First, we have the ability to move services around as required by the architecture in support of the business. For example, we can move customer transaction processing from an on-premise application server, to an application server running within a cloud-based platform, such as infrastructure as a service or platform as a service. Since you deal with the application at the services level, they are location- and platform-independent, and it should not matter where they are hosted.
Second, we have the ability to leverage virtualization or address core applications as logical instances that may run on any number of physical server instances, providing better resource utilization and scalability. In essence, you are talking to the applications through the services interface. The location where the instance actually runs is transparent to you.

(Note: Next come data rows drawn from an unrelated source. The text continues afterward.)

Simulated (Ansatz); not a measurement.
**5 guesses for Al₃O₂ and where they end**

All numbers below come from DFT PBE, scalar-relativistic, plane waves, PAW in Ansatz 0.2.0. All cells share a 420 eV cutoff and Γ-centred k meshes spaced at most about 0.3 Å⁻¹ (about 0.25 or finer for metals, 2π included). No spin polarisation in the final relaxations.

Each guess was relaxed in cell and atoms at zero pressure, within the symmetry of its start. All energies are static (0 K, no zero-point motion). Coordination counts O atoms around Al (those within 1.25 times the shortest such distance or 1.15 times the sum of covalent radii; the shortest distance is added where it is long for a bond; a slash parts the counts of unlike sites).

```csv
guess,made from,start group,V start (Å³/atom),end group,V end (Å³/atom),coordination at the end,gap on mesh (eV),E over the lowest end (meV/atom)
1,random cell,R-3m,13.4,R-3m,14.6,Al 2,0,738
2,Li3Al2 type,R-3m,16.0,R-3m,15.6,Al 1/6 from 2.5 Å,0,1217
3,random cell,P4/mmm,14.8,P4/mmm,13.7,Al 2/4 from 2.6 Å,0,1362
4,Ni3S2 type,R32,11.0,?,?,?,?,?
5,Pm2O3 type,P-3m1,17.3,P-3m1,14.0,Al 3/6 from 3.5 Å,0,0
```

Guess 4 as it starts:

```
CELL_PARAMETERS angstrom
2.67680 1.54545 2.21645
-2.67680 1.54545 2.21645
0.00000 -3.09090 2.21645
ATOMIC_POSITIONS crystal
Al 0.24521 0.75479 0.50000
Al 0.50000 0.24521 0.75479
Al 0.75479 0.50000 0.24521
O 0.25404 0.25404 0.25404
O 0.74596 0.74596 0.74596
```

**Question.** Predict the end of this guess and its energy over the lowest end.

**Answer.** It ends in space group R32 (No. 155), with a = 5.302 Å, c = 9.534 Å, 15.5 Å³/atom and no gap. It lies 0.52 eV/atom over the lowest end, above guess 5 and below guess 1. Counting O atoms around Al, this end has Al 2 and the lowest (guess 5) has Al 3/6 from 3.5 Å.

Finally, we have the ability to mix and match services for use within composite applications such as mashups or processes. This provides the agility aspect with the use of cloud computing architecture and SOA. Not only can you create applications processes quickly to solve business problems, but you can re-create them as needed, and thus provide the core value of agility. The use of cloud computing provides even more value since we do this using more cost-effective computing platforms.
Enough said. :-)
Those that look at cloud computing as separate and distinct from SOA are making a huge mistake. Indeed good cloud computing means leveraging SOA approaches, including how to approach the underlying architecture. Those that want to look at cloud computing as something new are making a huge mistake. Cloud computing is simply another set of architectural options within the context of SOA.